Rick's Blog

Underhill explains concerns about helipad

Commissioner Doug Underhill sent out an email to his constituents over the weekend regarding the safety stand down of the helipad atop the Perdido Key Fire Station that the Board of County Commissioners approved last Thursday.

From: Doug Underhill
Subject: The Truth About the Helicopter Pad on Perdido Key
Date: September 4, 2016 at 8:00:08 AM CDT

Friends and Neighbors,

I hope everyone is having a wonderful Labor Day Weekend. No matter how busy we get, we should never miss the opportunity to relax and enjoy the blessing we have of living in Paradise.
There is a lot of stray voltage and misinformation traveling around the Coconut Telegraph about the Helicopter Pad at the Perdido Key Firehouse. Gene’s surrogate-in-chief, a guy named Randy Cudd, used this issue to spin up his small group of people who are still very angry about losing power. He alone has created the narrative that I am closing the Helipad. Unfortunately, like most things from that camp, it is completely baseless and fabricated. I promised I would bring academic rigor, discipline and integrity to your government. In doing so, I am upsetting those who are invested in the status quo, and these lies are intended to disrupt those efforts. I ask you all to read this and help me spread the truth.
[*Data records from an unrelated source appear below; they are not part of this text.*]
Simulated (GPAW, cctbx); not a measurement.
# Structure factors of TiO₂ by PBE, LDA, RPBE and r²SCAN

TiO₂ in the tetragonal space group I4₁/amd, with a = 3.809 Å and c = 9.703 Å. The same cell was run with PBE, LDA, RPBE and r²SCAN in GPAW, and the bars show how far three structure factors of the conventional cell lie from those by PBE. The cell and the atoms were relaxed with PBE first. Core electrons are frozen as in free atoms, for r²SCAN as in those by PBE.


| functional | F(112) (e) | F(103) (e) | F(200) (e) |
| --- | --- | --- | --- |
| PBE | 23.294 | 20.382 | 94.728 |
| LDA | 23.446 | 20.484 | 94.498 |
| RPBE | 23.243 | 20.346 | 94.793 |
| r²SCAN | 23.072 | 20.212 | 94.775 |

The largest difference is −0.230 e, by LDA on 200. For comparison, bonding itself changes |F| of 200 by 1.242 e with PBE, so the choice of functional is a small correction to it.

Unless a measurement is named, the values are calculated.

Bottom Line Up Front: I am not closing, or attempting to close, the helipad.

The real story: I have called for a safety stand-down (standard operating procedure in the aviation industry) because of serious defects in our management of the facility:

1. It was never registered/Inspected by FDOT
2. It has never been inspected by the FAA since before flight operations began.
3. There is no regimen of periodic maintenance on the facility. None.
4. We had no insurance that would cover a crash. None. Think about that one.
5. There are no safety procedures in place, not even the basic daily “FOD Walkdowns” that keep the flight deck clean.
6. There are no Emergency Procedures in place…neither written, spoken, or exercised. Consider this: A crash on the roof that dumps burning aviation fuel over the firehouse will render the equipment in the firehouse unusable. How would that be dealt with?
7. When I query the staff, I get delays, obfuscated answers and a circling of the wagons. (Anyone who has ever had a leadership role would recognize this as a critical defect in the culture of the workplace.)

This stand-down will not affect the ability of our contractor to conduct a helicopter extraction on Perdido Key. Only half of the emergency flights off the Key originate from this rooftop helipad. Helicopter extractions occur safely and routinely from prepared and unprepared ground sites around the County.

In the spring of 2014 your jail blew up, killing and injuring people and plunging the county into a financial crisis from which we will not soon recover. Politics has caused us to gloss over the issue, and no “root cause analysis” has been done or will be done. The 7 conditions above are very similar to the culture and environment that existed prior to the explosion. I fear that we are no more serious today about managing our assets and our risk than we were when the jail blew up. I am asking the hard questions on this issue because I cannot tolerate a preventable catastrophe like the jail explosion. THIS WILL NOT HAPPEN ON MY WATCH.